HOPE, LOSS, AND INTERDEPENDENCE OF THE WAKE FAMILY
HOPE, LOSS, AND INTERDEPENDENCE OF THE WAKE FAMILY
In the spooky original comic novel, Wake the Dead by Steven McGee, readers meet a trio of siblings living a life only few can imagine. One built on necromancy; a ritual used in raising the dead. Whereas necromancy in literature usually suggests either cold ambition or creepy villainy, Steven instead presents a picture of family perseverance, emotional toughness, and fragile hope. In a dark universe filled with human and mystical dangers, the Wake siblings' finest magic is not merely bringing the dead back to life but also being a source of strength to each other in times of difficulties and challenges.
Wake The Dead follows the path of two sisters and their younger brother, bound not only by flesh and blood but by a wild, unwavering desire to reclaim their father's body, though not sure where it could be. Driven into the deadly business of necromancy to make a living, the siblings must survive a series of dangers from a religious sect with opposing ideologies who try to end their practice (known as the purists), to banshees that signal death rather than salvation. Yet amidst this darkness, the Wake family’s dependence on each other shines as a rare and resilient light.
Following their story is a chilling question: what keeps them moving forward? Is it the hope of being reunited with their father’s body, or the ignorance of its whereabouts that will not grant them rest? Steven McGee reflects this emotional doubt throughout the story, so that readers are exposed to not only gruesome combat and grisly rituals, but scenes of silent tenderness. The siblings brawl, scheme, and argue, but their bond is their strongest defense. Their necromantic abilities are secondary to their ability to trust, to lean on each other, when the weight of their grief threatens to eat them up.
Stylistically, Steven blends black humor with chilly suspense so that even as the stakes are dangerous, humor and human absurdity are present. His graphical comic welcomes readers to a world where the absurdity of life and death is mirrored in the absurdity of holding onto family in a disintegrating world. In Wake the Dead, the necromancy of the Wake siblings is a metaphor for the emotional resurrection we all attempt after a tragic loss.

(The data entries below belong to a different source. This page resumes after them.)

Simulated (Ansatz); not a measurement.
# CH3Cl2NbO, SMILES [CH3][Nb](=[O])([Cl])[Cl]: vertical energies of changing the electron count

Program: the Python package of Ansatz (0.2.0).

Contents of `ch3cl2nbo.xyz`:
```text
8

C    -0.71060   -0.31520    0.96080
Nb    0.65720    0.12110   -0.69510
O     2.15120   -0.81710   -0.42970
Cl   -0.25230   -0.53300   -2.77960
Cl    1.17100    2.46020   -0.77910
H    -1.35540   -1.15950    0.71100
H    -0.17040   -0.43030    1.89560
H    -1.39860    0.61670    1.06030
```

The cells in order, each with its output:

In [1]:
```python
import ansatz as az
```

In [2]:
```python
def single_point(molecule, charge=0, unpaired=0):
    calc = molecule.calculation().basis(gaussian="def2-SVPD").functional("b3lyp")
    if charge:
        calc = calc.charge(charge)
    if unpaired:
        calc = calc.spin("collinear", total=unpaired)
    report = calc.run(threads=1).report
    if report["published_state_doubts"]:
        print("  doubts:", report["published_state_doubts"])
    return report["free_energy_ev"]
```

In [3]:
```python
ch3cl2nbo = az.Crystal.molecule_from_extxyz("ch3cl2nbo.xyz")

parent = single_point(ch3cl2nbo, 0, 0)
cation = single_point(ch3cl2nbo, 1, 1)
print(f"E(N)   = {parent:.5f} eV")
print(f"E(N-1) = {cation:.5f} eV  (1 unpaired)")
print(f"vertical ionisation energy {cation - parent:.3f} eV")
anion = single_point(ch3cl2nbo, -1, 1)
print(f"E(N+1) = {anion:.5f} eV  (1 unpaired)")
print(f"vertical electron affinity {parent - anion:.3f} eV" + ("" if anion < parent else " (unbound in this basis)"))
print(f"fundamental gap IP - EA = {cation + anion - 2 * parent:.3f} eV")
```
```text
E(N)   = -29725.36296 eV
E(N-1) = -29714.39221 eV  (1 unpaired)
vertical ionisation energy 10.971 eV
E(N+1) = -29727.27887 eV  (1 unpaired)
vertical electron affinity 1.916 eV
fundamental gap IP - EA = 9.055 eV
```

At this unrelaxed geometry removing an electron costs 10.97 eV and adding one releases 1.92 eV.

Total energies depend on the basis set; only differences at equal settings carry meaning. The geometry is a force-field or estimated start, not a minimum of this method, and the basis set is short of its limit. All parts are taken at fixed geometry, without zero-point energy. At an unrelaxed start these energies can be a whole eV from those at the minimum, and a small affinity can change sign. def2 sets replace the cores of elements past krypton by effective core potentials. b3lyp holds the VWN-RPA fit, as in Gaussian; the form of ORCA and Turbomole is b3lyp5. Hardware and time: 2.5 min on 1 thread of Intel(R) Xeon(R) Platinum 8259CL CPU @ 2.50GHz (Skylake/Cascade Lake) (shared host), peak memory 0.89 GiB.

Wake The Dead is not just a tale of graveyards and ghouls. It is a lesson in survival not of the fittest, but of the most bonded. Steven McGee shows us that in the face of unstoppable decay, hope and misery have a tendency to drive the same road. It is only by reaching back for each other that the Wake family can push on through the darkness.
Written by: Andrea Kpolugbo










It looks spooky, but something worth my time to read because of the lessons you drafted from the whole story.
Thank you so much! Hope you’ll give it a read. There’s more to discover in the story.